It recently dawned on Doug Banister, pastor of All Souls Church in Knoxville, Tennessee, that it may be better spent in his own community. He uses the story of a young boy living in a dire situation to show how there are problems right in front of him that need to be addressed. He was worried about problems elsewhere and miss what was right in front of him.
That realization led him to re-think the thousands of dollars he spent on international mission trips. He makes the case for investing in the community of Knoxville in an article for Christianity Today.
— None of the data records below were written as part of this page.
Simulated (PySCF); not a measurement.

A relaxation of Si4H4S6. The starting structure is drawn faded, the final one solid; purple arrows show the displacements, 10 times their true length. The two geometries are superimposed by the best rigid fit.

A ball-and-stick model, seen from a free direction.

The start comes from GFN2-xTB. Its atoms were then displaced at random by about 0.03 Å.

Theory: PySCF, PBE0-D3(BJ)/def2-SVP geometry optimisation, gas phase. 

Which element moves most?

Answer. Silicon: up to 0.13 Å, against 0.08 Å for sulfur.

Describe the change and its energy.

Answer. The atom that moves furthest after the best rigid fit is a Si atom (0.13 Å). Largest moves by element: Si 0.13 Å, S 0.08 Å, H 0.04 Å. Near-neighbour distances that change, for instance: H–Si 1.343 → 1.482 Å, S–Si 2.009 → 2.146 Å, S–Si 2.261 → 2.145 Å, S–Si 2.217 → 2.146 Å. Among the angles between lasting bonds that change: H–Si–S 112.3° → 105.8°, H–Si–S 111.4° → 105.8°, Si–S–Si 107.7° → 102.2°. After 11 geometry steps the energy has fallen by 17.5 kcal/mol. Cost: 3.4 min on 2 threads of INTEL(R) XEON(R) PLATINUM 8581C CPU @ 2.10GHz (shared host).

Every time I hear of another $3,000 short-term mission trip, I think about Dan and Mary, whose ministry to Knoxville’s refugee community is chronically underfunded. I think about the 1,600 meals that the same sum would pay for at our rescue mission. I think about the inner city schoolteacher who dips into her $34,000 salary to pay for pencils and treats. I think of the 83-year-old widow with the $700 winter heating bill, waiting for a new roof she can’t afford. I think about the 50 children of prisoners on the waiting list for the underfunded Amachi mentoring program. I think about the 30 children who have never seen a deer who could go to a Bible camp in the mountains for the same amount of money it takes to send one person overseas for a week. And I think about the starving boy on my swim team.
The ideas are almost there, but he strays off the path. The problem with the mission trips is that the money could have been better spent both home and abroad. Rather than traveling to volunteer each year, he can have a greater impact by putting that same money behind community-based programs in Knoxville and Kathmandu.